FT Frontier Markets Summit 2014
The Project Firefly — Financial Times pilot program provides students with an excellent forum to share ideas with like-minded young thought leaders and participate in meaningful debate. Members are given a trial to FT.com and in some cases exclusive access to FT events, including the Frontier Markets Summit that I attended this month in New York.
First coined in 1992, the term ‘frontier market’ applies to a nation with an economy too small to be considered an emerging market. Such nations are fast growing with loosening investment environments and examples include Kenya, Myanmar, Estonia and Tunisia.

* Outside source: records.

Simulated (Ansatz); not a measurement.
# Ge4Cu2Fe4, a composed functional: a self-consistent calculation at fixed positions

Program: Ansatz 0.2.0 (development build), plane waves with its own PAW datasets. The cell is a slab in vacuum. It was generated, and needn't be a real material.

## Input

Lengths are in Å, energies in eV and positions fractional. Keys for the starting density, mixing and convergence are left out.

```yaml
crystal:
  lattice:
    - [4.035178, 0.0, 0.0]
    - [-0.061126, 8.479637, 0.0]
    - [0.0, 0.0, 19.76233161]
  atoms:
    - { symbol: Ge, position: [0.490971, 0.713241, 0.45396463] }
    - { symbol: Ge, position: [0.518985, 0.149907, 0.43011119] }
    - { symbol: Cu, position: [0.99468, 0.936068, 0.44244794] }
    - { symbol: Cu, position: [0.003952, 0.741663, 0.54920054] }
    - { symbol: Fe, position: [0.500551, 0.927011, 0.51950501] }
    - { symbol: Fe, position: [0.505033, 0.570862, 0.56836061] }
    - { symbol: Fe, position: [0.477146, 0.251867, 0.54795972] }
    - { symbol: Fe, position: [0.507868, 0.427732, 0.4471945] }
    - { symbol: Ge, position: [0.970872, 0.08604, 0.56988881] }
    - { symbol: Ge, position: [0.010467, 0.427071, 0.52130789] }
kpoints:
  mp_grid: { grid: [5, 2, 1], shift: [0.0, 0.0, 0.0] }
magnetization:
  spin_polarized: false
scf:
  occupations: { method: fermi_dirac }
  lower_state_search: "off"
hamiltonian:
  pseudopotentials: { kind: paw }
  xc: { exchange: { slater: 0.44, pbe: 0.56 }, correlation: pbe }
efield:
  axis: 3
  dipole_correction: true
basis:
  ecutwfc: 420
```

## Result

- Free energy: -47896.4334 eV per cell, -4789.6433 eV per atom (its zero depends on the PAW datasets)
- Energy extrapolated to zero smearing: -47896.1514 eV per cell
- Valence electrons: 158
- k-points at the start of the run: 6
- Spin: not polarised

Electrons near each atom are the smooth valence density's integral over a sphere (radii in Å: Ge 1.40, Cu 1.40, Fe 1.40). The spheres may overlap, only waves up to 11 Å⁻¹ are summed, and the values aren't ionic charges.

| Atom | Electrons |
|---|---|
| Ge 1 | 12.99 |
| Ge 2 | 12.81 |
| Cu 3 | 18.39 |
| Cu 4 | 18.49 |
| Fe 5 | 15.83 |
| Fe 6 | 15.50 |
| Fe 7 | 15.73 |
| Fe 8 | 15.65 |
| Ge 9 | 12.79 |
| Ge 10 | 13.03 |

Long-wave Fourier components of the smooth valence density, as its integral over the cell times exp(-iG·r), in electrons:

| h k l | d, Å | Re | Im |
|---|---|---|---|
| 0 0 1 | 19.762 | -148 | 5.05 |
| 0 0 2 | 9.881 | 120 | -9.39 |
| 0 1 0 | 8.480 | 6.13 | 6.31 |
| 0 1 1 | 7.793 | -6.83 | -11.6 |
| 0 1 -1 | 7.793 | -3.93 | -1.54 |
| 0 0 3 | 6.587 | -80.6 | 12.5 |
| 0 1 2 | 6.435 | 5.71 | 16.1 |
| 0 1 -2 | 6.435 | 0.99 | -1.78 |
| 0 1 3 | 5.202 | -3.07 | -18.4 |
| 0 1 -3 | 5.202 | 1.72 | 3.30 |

Much of the recent press has been negative on frontier markets, focusing on exchange rate depreciation, the decline in energy prices and (in West Africa) Ebola. On the surface, such news comes off as unsettling to readers and investors, but it’s important to note that frontier markets have had a decade of promising achievements on the structural front. At the summit, Deputy Managing Director of the IMF Min Zhu presented his case for frontier markets, noting an impressive savings rate, manageable debt/credit growth and strong competitiveness. In chatting with him before the presentation, he remarked that his views were ‘unconventional,’ speaking to the negative light frontiers have come accustomed to since 2008.
In some cases the negative press has been warranted. Although frontier markets as a whole performed well from 2002 through 2007, they failed to regain that performance post-crisis while emerging markets comfortably surpassed all time highs in the global hunt for yield. This fact has contributed to the recent ‘out of sight and out of mind’ nature to coverage. With financial reporting mostly focused on public equities, the private equity successes noted at the conference have largely gone under the radar in recent years.
Still, and as detailed in my energy post at Project Firefly, volatility suppression and low rates over the last five years have built up excesses that are not easily unwound. Frontier markets are no exception to that fact and dynamics of the current market could exasperate any sell-off, especially as liquidity dries up.
Still, when looking at an all-weather portfolio structure for the next 50 years over the next 5, frontier markets offer an attractive case. This is especially true when considering relative valuations in volatile times. As Everest Capital (a founding sponsor of the event) notes, when looking at frontier markets as a whole you have low multiples around 9 for attractive 20% growth rates. There are risks, but for those seeking above average returns in the long run, it is impossible to ignore the allure.
As capital markets become more accountable, investors will benefit from reliability. Hades Ibrahim of the Mo Ibrahim Foundation spoke at great lengths during the summit about accountability and how measuring it can benefit those seeking a lower risk profile. The foundation compiles data in order to form the Ibrahim Index of African Governance (IIAG) which looks at safety and the rule of law, human rights, economic opportunity and human development. On the Ebola risk played up by the media, Ms. Ibrahim wittingly noted Ghana’s closer proximity to London over Nairobi.
In making investments, market participants will undoubtedly have to perform or acquire more research than is the norm, but the FT Frontier Markets Summit highlights an incredible growth story being written from Nigeria and Oman to Myanmar and Bangladesh.